Some take issue with the large fluctuation of grades for 14 percent of the 1,200 schools, questioning if the measurement system is a stable one.

One father commented on SchoolBook that his son's elementary school went from an F to an A in a single year with the same staff and principal.

"Any measure of 'performance' that can create such a wide disparity in a single year is meaningless," Steven Levine said.

Others lament the weight given to standardized tests, and basing a report card on a single year's test scores.

"I have always thought of them as fairly inconsequential," said Juhyung Harold Lee, a fifth-grade teacher at P.S. 124 Yung Wing elementary school in Manhattan's Chinatown. "I don't think that they really depict a school's progress or quality in any meaningful sort of way."

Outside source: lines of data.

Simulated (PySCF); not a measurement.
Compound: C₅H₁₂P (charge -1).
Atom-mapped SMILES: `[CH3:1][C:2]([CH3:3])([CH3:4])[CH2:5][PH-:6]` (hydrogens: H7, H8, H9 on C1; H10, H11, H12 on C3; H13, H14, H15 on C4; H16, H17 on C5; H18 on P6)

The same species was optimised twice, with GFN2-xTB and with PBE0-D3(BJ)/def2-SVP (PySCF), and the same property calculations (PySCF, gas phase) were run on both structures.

Lee's school fell from an A grade in the past several years to a B grade this year. Lee hypothesizes that the school lost points on the "student progress" measure of year-to-year growth on test scores, which counts for most of the report. Students at Yung Wing tend to be high-performing, he said, so they did not have as much room to grow as pupils in struggling schools. Three-quarters of the school's pupils were proficient on the state's English Language Arts exams this year and almost 90 percent were proficient in math.

Lee's complaint is frequently raised at high-scoring schools. But the city says it compares each school to a "peer group" of 30-40 schools with similar demographics, in order to see whether other schools have made more progress with the same populations. This is why education officials have argued all along that even high scoring students can make progress, because they've seen other schools where it happens.

But that emphasis on test scores is precisely what worries teachers such as Lee.

Only 15 percent of the progress report score is based on input from teachers and parents, he noted, "which to me seems like the most meaningful indicators" of how the school is doing. Lee also questions basing such a large majority of the report on a standardized test that has been changing from year to year as the state phases in tougher standards. For instance, he said, students had to adjust to longer testing time which could have affected their stamina.

"So, for me, it's very hard to understand how they can really unpack the growth that's happening there."

Then there's the fact that progress reports are based on a single year's metrics. Critics say this methodology can result in big swings. About a quarter of the 100-plus schools that got D's and F's on their progress reports this year got A's and B's the previous year.

"You want to give schools a really good indicator of how they're doing right now," said James Liebman, Columbia Law School professor who worked with the city's Department of Education to develop the first school progress report.

Back in 2007, officials had discussed basing the progress reports on several years' worth of data. But that idea was rejected.

"If you take three-year averages of how schools would do," said Liebman, "you could dilute what's really important to a school, which is 'The things that we're doing right now, how well are they working?'"

Shael Polakow-Suransky, the city's chief academic officer, noted that the city does include a chart on each school's progress report showing how it's fared over the last three years. But he agreed that progress report plays an important role of measuring annual shifts and that, yes, schools can change enough in a year to cause a big rise or fall in their letter grade.

"When you dig in behind why things decline in a school, often what you find is that there was something that happened in that school," he said. "It could have been a change in staff or leadership. It could have been something around the curriculum. It could have been something around the facilities."

The progress reports offer at least a point of inquiry, Suransky and Liebman say, to reflect on what may be contributing to changes in the school's performance. And decisions about whether to close a struggling school are never based solely on one year's progress report, said Suransky. The city looks at multiple years' worth of data and more qualitative evaluations, such as school visits and meetings with staffers.

But Aaron Pallas, professor of sociology and education at Teachers College at Columbia University, said the methodology behind the city's progress reports offer "a kind of false sense of precision."

He singled out the peer index, which is used to compare schools that have similar demographics. The index takes into account economic need, students with disabilities, students who are black and Hispanic and English language learners.

Principals often complain about these groupings, claiming their schools are frequently compared to schools that are actually very different. Or to schools that are so similar that a slight fluctuation in one school's test scores can lead to a big change in another school's progress report.

The principals union has said that progress reports are useful, but don't tell the whole story of progress for a school.